Several days ago, I posted about possibly being gender fluid. Since then, after taking the advice offered (essentially, just thinking!), I've decided that agender seems to fit me. I am AFAB and have hardly ever thought about being anything else (until about a week ago). Now, when I think about past experiences, it seems obvious that I was experiencing dysphoria. I don't feel "male", but now that I have started paying attention to myself, I notice a serious lack of comfort as a female. I'm not just a tomboy, although that does apply to some extent. My body makes me extremely uncomfortable, to the point where I cannot walk past mirrors without feeling horrible. Being referred to by female pronouns is nearly unbearable. I don't identify with any binary genders, which makes me think agender. Other non-binary genders don't seem to fit.
I have about one question for you: Do you feel like you don't have a gender/that you are gender neutral/like you don't care? I can only give text-book feedback, sorry ^_^ Hopefully some agender or non-binary people can come and comment.

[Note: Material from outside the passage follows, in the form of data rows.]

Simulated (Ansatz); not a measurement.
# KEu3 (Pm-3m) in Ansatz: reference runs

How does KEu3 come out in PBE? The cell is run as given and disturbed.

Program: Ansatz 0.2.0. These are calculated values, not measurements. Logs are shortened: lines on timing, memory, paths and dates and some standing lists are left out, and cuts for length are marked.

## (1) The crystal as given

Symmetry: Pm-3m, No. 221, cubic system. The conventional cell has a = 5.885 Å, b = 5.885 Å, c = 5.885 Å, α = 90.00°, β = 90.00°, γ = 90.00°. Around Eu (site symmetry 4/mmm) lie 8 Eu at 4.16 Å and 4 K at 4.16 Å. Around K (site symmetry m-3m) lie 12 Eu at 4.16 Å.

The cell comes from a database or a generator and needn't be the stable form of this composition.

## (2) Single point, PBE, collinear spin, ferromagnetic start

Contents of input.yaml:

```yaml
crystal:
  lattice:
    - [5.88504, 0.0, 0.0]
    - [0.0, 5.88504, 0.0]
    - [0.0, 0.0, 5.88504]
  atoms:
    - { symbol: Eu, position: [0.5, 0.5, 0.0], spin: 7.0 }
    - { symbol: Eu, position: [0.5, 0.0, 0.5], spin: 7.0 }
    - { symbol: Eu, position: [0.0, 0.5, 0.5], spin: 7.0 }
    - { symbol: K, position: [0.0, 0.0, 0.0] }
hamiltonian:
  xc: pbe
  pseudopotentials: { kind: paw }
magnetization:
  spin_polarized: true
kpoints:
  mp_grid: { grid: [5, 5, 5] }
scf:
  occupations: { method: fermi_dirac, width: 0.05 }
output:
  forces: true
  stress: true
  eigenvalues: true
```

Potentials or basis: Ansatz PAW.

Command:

Hey! So, with my experience with being agender, I feel a similar way. Speaking from experience, most of the time I feel genderless. I don't want to be in a male, or female body. I don't want to be confined to a binary gender. I basically feel as if I have no gender at all. It's a weird feeling. You're the only one who can fully know, but I hope I helped. If you have any questions please ask
I concur with Taxoc and will also add something Owen said a while back which also resonates with my own experience: Basically, gender is an academic concept to me. I understand it intellectually but do not experience it myself. Also, to add agender doesn't mean you have to act or dress gender neutral or have to use or prefer genderneutral pronouns. You can, but it's not a prerequisite.